Dr. Yue Qin, Study Corresponding Author, Peking University
China's commitment to achieving carbon neutrality by 2060 demands a significant shift toward reliance on solar and wind energy. Unlike fossil fuels, renewable energy sources like solar and wind are inherently variable and subject to meteorological conditions, presenting challenges to the stability of electricity supplies.
While individual renewable energy sources have been extensively researched, much less attention has been given to the compounded challenges arising from simultaneous low solar and wind energy availability. Despite growing awareness of compound events, such as drought-heatwave or wind-precipitation extremes, their impact on renewable energy systems remains underexplored, especially in China, a leading global investor in solar and wind energy.
The study identifies strong topographic influences on the frequency of compound LSLW extremes, with a national average occurrence of 16.4 days annually (10th-90th percentile range: 5.3–32.6 days).
Eastern China’s renewable energy supply is particularly affected, with power output during these events dropping by approximately 80 % compared to average climate conditions. Future climate scenarios project an increase in the frequency of such events across China, with regions like the Tibetan Plateau and northwestern China experiencing the highest frequencies and significant increases.
In particular, a striking increase of compound LSLW extremes’ frequency occurs under the SSP370 scenario with aerosol emissions increase due to the assumption of a lenient air quality policy.
Licheng Wang, Study Lead Author, Peking University
Wang said, “It is noteworthy that the distinct increase in aerosol loading under SSP370 scenario, likely plays an important role in driving the most striking increases in compound LSLW extremes’ frequency observed nationwide. The high aerosol loading weakens wind speed by inducing a more stable boundary layer and attenuates radiation by absorbing and scattering incoming solar radiation.”
The research also examines inter-grid electricity transmission as a potential adaptation strategy, finding that it could mitigate the frequency and intensity of compound LSLW extremes by over 91 % and reduce power output failures by 59 %-85 %.
The Tibetan region, or Xizang, shows the greatest potential to alleviate LSLW-induced renewable power shortages for other areas through grid interconnections. However, the current interregional electricity transmission infrastructure in Xizang is limited due to geographic and economic constraints. Enhancing renewable energy infrastructure in Xizang could play a pivotal role in supporting China’s carbon neutrality goals.

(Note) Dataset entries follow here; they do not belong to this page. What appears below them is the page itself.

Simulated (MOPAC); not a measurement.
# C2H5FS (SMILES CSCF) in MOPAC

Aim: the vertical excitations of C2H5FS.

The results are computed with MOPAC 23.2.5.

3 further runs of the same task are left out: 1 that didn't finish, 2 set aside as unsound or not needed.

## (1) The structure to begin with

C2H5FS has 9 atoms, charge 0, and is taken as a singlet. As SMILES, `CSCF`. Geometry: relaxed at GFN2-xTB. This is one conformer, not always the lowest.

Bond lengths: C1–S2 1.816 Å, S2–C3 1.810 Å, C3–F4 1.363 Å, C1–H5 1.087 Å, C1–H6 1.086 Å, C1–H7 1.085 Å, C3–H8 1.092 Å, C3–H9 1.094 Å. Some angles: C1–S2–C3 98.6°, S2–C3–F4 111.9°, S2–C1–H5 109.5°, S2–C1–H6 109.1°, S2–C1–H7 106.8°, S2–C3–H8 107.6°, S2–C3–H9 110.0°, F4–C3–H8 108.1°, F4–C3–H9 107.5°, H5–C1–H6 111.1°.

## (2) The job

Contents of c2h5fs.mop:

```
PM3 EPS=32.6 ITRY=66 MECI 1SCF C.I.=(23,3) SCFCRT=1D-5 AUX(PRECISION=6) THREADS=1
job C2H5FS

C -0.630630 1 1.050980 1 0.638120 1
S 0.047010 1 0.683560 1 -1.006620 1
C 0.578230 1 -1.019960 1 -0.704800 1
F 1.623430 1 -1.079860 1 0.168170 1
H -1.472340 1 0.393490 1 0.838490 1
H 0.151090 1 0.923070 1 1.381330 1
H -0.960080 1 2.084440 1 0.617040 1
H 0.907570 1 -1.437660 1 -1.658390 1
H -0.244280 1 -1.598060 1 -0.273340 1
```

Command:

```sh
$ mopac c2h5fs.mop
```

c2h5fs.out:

A comprehensive understanding of China’s compound LSLW extremes is essential for informed renewable energy investment and power sector planning. Without it, China’s pursuit of carbon neutrality—an integral part of global carbon mitigation efforts—could face significant setbacks.
By revealing the geospatial and temporal evolution of compound LSLW extremes and their underlying physical mechanisms under climate change, our study emphasizes that these events are not random but predictable. This underscores the importance of proactive preparation and mitigation to address this pressing challenge.
Dr. Yue Qin, Study Corresponding Author, Peking University
Journal Reference:
Wang, L., et al. (2024) Unraveling climate change-induced compound low-solar-low-wind extremes in China. National Science Review. doi.org/10.1093/nsr/nwae424.